Embedded Topic Models (ETM)
Embedded Topic Models (ETM) integrate pre-trained word embeddings (e.g., Word2Vec, FastText, GloVe) into topic modeling. This often produces more semantically coherent topics.
Why Use Embeddings?
Traditional topic models (PF, LDA) treat words as independent. ETM uses embeddings to leverage semantic relationships:
Without embeddings (PF):
Words “car” and “automobile” are completely separate
No semantic similarity captured
May discover both in different topics
With embeddings (ETM):
“car” and “automobile” are similar in embedding space
Model encourages co-occurrence in topics
Topics are more coherent and interpretable
Benefits:
✓ More coherent topics ✓ Better handling of synonyms ✓ Leverages external semantic knowledge ✓ Often faster convergence
When to Use ETM
Use ETM when:
✓ You have pre-trained embeddings available ✓ You want highly coherent topics ✓ Semantically similar words should group together ✓ You have sufficient computing resources
Consider basic PF if:
✗ No pre-trained embeddings available (or corpus-specific) ✗ You want complete control over topic formation ✗ Computational resources are limited ✗ Embedding artifacts would introduce bias
Model Overview
ETM extends PF by constraining topics in embedding space:
Key idea: Topics (distributions over words) are located in the word embedding space.
Mechanism:
Each word has an embedding vector (pre-trained)
Each topic is located at a point in embedding space
Word probability in topic depends on distance/similarity
Formally:
P(word w | topic z) ∝ exp(-||embedding_w - topic_center_z||²)

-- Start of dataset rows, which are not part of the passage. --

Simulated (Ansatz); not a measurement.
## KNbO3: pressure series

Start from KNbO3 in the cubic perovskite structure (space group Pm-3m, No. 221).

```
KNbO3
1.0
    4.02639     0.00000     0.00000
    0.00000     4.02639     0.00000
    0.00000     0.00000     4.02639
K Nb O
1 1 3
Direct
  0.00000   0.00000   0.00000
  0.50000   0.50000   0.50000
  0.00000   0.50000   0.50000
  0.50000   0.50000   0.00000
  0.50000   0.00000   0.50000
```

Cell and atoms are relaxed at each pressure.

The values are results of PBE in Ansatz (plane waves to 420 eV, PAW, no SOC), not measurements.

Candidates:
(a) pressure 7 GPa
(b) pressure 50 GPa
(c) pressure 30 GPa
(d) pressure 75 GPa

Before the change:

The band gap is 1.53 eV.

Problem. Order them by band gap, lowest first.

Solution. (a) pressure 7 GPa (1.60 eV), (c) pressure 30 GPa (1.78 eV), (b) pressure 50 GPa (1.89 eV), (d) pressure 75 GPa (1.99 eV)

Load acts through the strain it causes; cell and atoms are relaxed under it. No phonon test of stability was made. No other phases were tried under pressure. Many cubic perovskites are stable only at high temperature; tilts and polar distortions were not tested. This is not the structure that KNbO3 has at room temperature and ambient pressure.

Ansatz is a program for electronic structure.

Close words in embedding space have higher probability in same topic.
Basic Usage
from poisson_topicmodels import ETM
import numpy as np
# Pre-trained embeddings: (vocab_size, embedding_dim)
embeddings = load_pretrained_embeddings('glove') # Shape: (500, 300)
model = ETM(
counts=counts,
vocab=vocab,
embeddings_mapping=embeddings,
num_topics=10,
batch_size=32,
)
params = model.train_step(num_steps=200, lr=0.01, random_seed=42)
# Results use the same API as other models
model.summary()
top_words = model.return_top_words_per_topic(n=10)
beta = model.return_beta() # uses softmax(ρ @ α)
categories, e_theta = model.return_topics() # neural encoder inference
Loading Pre-trained Embeddings
From file (GloVe format):
import numpy as np
def load_glove_embeddings(filepath, vocab, embedding_dim=300):
"""Load GloVe embeddings for given vocabulary."""
embeddings = {}
with open(filepath, 'r') as f:
for line in f:
parts = line.split()
word = parts[0]
if word in vocab:
embeddings[word] = np.array(parts[1:], dtype=np.float32)
# Create matrix for vocab
embedding_matrix = np.zeros((len(vocab), embedding_dim), dtype=np.float32)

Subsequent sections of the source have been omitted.